On September 11, 2001, I was running for mayor and in my campaign office. I was listening to The Dan Pierce Show on WGIR-AM when I heard him announce that the North Tower of the World Trade Center had been hit by a plane. What was, in the moment, an oddity became much, much more when Dan brought word that the South Tower had been hit. In that instant, we knew it was war.
Then came the attack on the Pentagon. Fearfully, we wondered, “how many more are coming?”
Later, we would find out that America’s first counter attack against those who murdered our fellow citizens that day ended with United Flight 93 crashing into an open field in Shanksville, PA after passengers. led by Todd Beamer who famously declared “let’s roll!” fought to overtake the crew of their hijacked plane.

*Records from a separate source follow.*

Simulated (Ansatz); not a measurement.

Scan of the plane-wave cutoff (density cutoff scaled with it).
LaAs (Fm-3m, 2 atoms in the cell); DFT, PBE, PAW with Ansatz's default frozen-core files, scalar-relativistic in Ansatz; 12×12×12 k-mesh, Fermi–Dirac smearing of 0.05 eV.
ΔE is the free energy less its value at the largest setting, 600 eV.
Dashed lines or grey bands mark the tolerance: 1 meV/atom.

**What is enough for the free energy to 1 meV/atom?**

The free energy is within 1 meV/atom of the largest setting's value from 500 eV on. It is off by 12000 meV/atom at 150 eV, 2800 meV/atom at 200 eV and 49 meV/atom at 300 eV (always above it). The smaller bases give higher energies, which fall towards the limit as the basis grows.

Churches across Manchester opened and special services were held. At my own parish, Ste. Marie’s in West Manchester, it was standing room only as Rev. Marc Montminy, our pastor, tried to make sense of it all, assuring us that God was with us now more than ever.
On September 12th, America was united in the aftermath of a massive terrorist attack that had claimed more lives than the Japanese bombing of Pearl Harbor.
It didn’t take long for that unity to dissipate and transform itself into the tragic disunity we have today where the President of our nation can, with a straight face, call for unity while declaring his political opponents, which make up half the country, “represent an extremism that threatens the very foundations of our republic.”
Fifteen years ago, my wife and I attended the Weekend to Remember, a marriage retreat, to celebrate our 10th anniversary. One of the sessions was on how married couples could “fight fair.” A key takeaway from that session was that our spouse “is not my enemy.” It’s a lesson that could benefit today’s political climate. If we, whomever or whatever “we” may be, are truly about resolving the challenges faced by modern day life, they we have to recognize that we are not each others’ enemies if we disagree and that the continued vilification of the other will accomplish what no foreign enemy could achieve and that is the collapse of our nation, the greatest experiment in self governance ever attempted in world history.
The external threats to our country are very real. Let’s not give them the upper hand by being the house divided against itself that President Lincoln warned against.